STAC - Independent Lab Tests for Investment Banking Technology
You don’t have to use the latest and greatest tech – you can always just get out of the (trading) business.
That was the message from Peter Lankford, co-founder of STAC, the New York-based Securities Technology Analysis Center.
“Trading firms can continue to invest or they can choose to exit markets that require high performance technology. It’s that binary nowadays. There is innovation all over the place. I don’t remember when so much was focused on industry performance.”
Made up of seasoned trading market specialists, STAC set up to help firms by testing new combinations of hardware and software and measure the performance. Lankford said the market has seen a huge proliferation of viable solution stacks, market data vendor, event processing engines, fast operating systems and new processors.
“Nobody has time to test all this stuff.” Nor do they have the equipment and skills to measure latency in the sub-microsecond range. STAC has the expertise, and it can set up tests where all but one element remains constant. Then it can swap out processors, for example, to see what difference a new chip will make.
2007 saw the trading low latency arms race gain pace, a pace in which STAC played an important part as route to achieve public quality independent test results. The emerging issue however was that while test results made impressive reading in their own right – and drew the markets’ attention, it was difficult to draw comparisms and identify objective differentiation between solution stacks under test.

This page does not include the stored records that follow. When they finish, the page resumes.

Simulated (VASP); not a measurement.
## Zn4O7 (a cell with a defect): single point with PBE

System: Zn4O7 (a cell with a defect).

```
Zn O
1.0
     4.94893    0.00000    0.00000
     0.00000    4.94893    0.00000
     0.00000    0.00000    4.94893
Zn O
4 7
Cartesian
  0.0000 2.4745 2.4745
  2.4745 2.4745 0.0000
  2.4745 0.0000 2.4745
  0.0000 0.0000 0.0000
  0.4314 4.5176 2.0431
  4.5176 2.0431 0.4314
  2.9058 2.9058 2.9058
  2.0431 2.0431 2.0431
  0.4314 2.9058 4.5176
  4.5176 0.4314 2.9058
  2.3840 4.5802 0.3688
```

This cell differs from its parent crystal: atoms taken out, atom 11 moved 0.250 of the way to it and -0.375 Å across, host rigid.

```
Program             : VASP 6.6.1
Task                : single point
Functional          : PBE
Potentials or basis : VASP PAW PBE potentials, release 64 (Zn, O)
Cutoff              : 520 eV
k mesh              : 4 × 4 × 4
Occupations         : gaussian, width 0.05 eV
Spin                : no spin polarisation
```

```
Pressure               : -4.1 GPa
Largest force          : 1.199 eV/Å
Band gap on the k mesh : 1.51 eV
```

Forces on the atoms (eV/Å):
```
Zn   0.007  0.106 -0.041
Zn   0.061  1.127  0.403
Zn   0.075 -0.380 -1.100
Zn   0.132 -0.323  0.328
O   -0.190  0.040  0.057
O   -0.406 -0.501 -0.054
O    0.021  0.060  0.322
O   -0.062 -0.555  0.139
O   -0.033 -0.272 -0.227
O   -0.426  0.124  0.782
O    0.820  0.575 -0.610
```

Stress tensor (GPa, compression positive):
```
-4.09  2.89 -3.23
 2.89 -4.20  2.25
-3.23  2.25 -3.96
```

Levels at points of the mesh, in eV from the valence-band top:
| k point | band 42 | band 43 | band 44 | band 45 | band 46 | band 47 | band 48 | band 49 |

Responding to this – in September 2007 STAC established under its auspices the benchmark council – a council of market firms and significant vendors – with the objective of defining de fcato standard tests for the major workloads in the trading cycle.
STAC, in full view of the council, is now developing a spec for direct exchange feed or ticker plant solutions, known as test STAC M1, distribution functions will be measured via STAC M2 and analytics and data management (CEP and its derivatives) are on the drawing board.
That gives us high fidelity replays of live feeds, so we can get the spikiness of the markets with all their bursts.”
Users who don’t need the fastest speed, such as pension funds and insurers, can use the STAC labs to see the tradeoff between very fast and very expensive and reasonably fast and less expensive.
Intel and STAC have been collaborative throughout recent months – with the common view of establishing testing initiatives which are useful to the market. This is slated to grow through sharing lab facilities and working in virtual skills teams which best leverage STACs trading domain expertise and Intel’s infrastructure engineering, tuning and optimization capabilities via the fasterLAB centre.